Inspired by a Medium article...

Coding in Color

... I've been thinking a lot about semantic code highlighting lately.

I've been writing a lot of Lua at work that gets interpreted by C++ code, and owing to the structure of the workflow, there's a long time between writing code and testing which means little mistakes like typos cost me a lot of time. Rather than trying to get better at not making mistakes... I try to find better tools. I started wondering if semantic highlighting would make certain mistakes more visually obvious.

I looked for a Sublime Plugin that would do this, and I found a couple, but when I installed them they didn't work on most of the code for some reason. I could tell the semantic highlighter was doing something, but most of the code was still a neutral color.

My theory as to why is that these plugins are trying to understand the language too much. To really (really) properly color the code in a way that's aware of the language, the text editor has to do a lot of the work of the compiler and that seems impractical.

But I don't really need that. I don't mind, for instance, if the highlighter colors a variable called foo the same color in two different functions. I don't mind if the highlighter doesn't have a very advanced concept of the language at all, in fact.
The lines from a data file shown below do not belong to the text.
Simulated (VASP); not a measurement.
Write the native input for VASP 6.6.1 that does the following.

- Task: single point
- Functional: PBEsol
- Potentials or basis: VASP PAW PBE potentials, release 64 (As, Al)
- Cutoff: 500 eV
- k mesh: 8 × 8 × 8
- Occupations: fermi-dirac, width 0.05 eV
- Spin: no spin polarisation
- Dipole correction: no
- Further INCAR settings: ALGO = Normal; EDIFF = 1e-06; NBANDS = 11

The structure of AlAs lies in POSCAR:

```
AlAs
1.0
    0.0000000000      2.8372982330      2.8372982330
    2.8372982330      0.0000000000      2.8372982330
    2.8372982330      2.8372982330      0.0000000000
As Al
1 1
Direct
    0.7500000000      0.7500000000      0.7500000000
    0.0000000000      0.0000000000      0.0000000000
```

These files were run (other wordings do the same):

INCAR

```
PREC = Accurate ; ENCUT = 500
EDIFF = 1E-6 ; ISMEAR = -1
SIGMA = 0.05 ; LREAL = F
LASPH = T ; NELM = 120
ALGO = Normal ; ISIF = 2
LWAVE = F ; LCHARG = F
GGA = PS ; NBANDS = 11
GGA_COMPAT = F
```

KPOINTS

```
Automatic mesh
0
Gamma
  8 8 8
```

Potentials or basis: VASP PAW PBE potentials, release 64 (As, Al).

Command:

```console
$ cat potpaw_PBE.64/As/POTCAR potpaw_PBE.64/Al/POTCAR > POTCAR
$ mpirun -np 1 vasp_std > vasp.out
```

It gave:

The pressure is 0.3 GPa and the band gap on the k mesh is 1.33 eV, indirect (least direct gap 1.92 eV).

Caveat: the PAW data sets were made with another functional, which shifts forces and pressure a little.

So, the other day, I spent the morning writing this:

import sublime
import sublime_plugin
import hashlib

def hash_string(s):
    return int(int(hashlib.md5(s).hexdigest(), 16)%360)

def get_scopename(h):
    return "explicit-hue-"+str(h)

class ColorerListener(sublime_plugin.EventListener):
    def redo(self, view):
        word_regions = view.find_all("[_A-Za-z][_a-zA-Z0-9]*")

        hash_to_region_list = {}
        for region in word_regions:
            h = hash_string(view.substr(region).encode('utf-8'))
            hash_to_region_list[h] = hash_to_region_list.get(h, []) + [region]

        for h in range(0, 360):
            view.erase_regions(get_scopename(h))

        for h, regions in hash_to_region_list.items():
            scopename = get_scopename(h)
            view.add_regions(scopename, regions, scopename, "", sublime.DRAW_NO_OUTLINE)

    def on_modified(self, view):
        self.redo(view)

    def on_activated(self, view):
        self.redo(view)

That is the source code to a Sublime plugin. Sublime colors text using a collection of objects of type Region. A Region is an interval of characters with a starting and ending index. The function view.add_regions makes a list of regions all active in the current text view. And each Region can be assigned a "scope" when its added. A "scope" is a string associated with it which determines its color according to xml in user-defined settings. The intended use for these scopes seems to be something like: the highlighter indicates using a scope that something is keyword or somesuch language construct and then all keywords are assigned the same color which can be controlled in the program in user preferences.

Of course, what I want is to color each word a different color with a pseudo-random hue, but I'm stuck going through the same pipeline, so what I've done is populate a settings xml file with 360 entities like this...

<dict>
    <key>name</key>
    <string>explicit-hue-94</string>
    <key>scope</key>
    <string>explicit-hue-94</string>
    <key>settings</key>
    <dict>
        <key>foreground</key>
        <string>#5b6ed6</string>
        <key>background</key>
        <string>#000000</string>
    </dict>
</dict>

(Which I generated using this script)

import colorsys
import math

template = """
        <dict>
            <key>name</key>
            <string>steve</string>
            <key>scope</key>
            <string>steve</string>
            <key>settings</key>
            <dict>
                <key>foreground</key>
                <string>#0000ff</string>
                <key>background</key>
                <string>#000000</string>
            </dict>
        </dict>
"""

def rgb_to_hex(rgb):
    return '#%02x%02x%02x' % tuple(map( lambda x: int(x * 255), rgb ))

for i in range(0,360):
    rgb = colorsys.hls_to_rgb(i * math.pi / 180.0, 0.6, 0.6)

    this_text = template.replace("steve", "explicit-hue-" + str(i))
    this_text = this_text.replace("#0000ff", rgb_to_hex(rgb))

    print this_text

...giving me 360 scopes of different hue.

Here's the result:

I mean, it really doesn't know what language that is. It has the basic functionality. currentIndex is the same color throughout, and that's the point. It doesn't know what is commented, maybe I'll fix that some day. But such as it is, I've been using this at work and it's already saved me some time.